Q. Is it necessary to embalm?
A. When cremation is to follow soon after death, embalming is not necessary. When cremation follows the funeral liturgy, embalming is usually required. Each state has its own regulations in this matter, but generally the rule is that a deceased human body that is not buried or cremated within 48 hours is to be embalmed or refrigerated.
Q. Is it necessary to purchase a casket if I am cremated?
A. No, it is not necessary to purchase a casket for cremation. If you choose to have the body present for the funeral Mass with cremation later, then rental of a casket is an option. Most funeral directors offer casket rental.
Q. What is the proper container for cremated remains?

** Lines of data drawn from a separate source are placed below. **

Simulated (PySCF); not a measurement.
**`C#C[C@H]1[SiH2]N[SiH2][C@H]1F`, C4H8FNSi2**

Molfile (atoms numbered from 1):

A. The U.S. Bishop’s Committee on the Liturgy has determined that urns must be simple and unadorned. Ostentatious urns, statuary, and space capsules are examples of “designer” containers now being offered that are unacceptable in Catholic funeral practices. It is also unacceptable to have any part of the cremated remains be made into jewelry, dishes, art works, etc.
Q. If I choose cremation, is it necessary to call a funeral home?
A. Yes. In North Carolina, a registered funeral director always performs the cremation. It is important to note you are not required to have a viewing of the body at that funeral home.
Q. Can a family member be present at the cremation?
A. Although not customarily done, family members may choose to be present during cremation.
Q. How are the cremated remains transported to the church?
A. Typically, the cremated remains are delivered directly to the church by the funeral director at the time of the funeral.
Q. Must cremated remains be buried or interred?
A. Yes. Respectful final disposition of cremated remains requires burial, or internment in a columbarium, as a final permanent resting place.
Q. What funeral rites are celebrated when a person is cremated?
A. In the Order of Christian Funerals, the United States bishops have included prayers that are used when the cremated remains are present in a church. The following rituals may be celebrated:
• Prayers After Death
• Gathering in the Presence of the Body
• Vigil for the Deceased
• Funeral Mass or Funeral Liturgy Outside Mass
• Rite of Committal
Q. Should I schedule a funeral Mass before or after cremation?
A. The Church prefers cremation after the funeral Mass. However, an indult has been granted by the Holy See which provides for the celebration of the Mass with the cremated remains in church.
Q. Do I need permission to have cremated remains in church for the funeral liturgy?
A. The indult granting authority to perform a funeral liturgy in the presence of cremated remains (in place of the body) requires a bishop’s authorization. Although the Bishop of the Dioceses of Raleigh has authorized it, it is customary that you inform the Pastor prior to cremation.
Q. What duration of time occurs between death, cremation, and the funeral Mass?
A. The answer to this question depends on various factors, such as the place of death, scheduling a time for cremation, the Church calendar, and the schedule of the parish. Consult your funeral director and the parish office for details.
Q. What happens at the funeral Mass with cremated remains?
A. A journey, which began at baptism, comes to conclusion as we enter into eternal life. Significant attention should be given to the primary symbols of the Catholic funeral liturgy, as stated in the Order of Christian Funerals and its commentaries. The paschal candle and sprinkling with holy water are primary symbols of baptism and will be used during the Mass.
During the funeral Mass, the cremated remains are treated with the same dignity and respect as a deceased body. The remains are sealed in an urn, which is carried in procession by pallbearers (usually two), and set upon a table where the coffin would normally be placed.
Photos and other mementos may be used at a vigil, but are generally not appropriate during the Mass.
Q. How much time elapses from the funeral Mass until the remains are interred in the columbarium?
A. If the body is present at the funeral Mass, the funeral director will advise you on the time necessary to do the cremation. It is usually a day or two. The internment then follows shortly thereafter.
If the cremated remains are present at the funeral Mass, typically internment immediately follows the Mass.
Q. Is a ritual conducted when the remains are interred in the columbarium?
A. Yes. The Rite of Committal is very similar to the service conducted at a gravesite in a cemetery.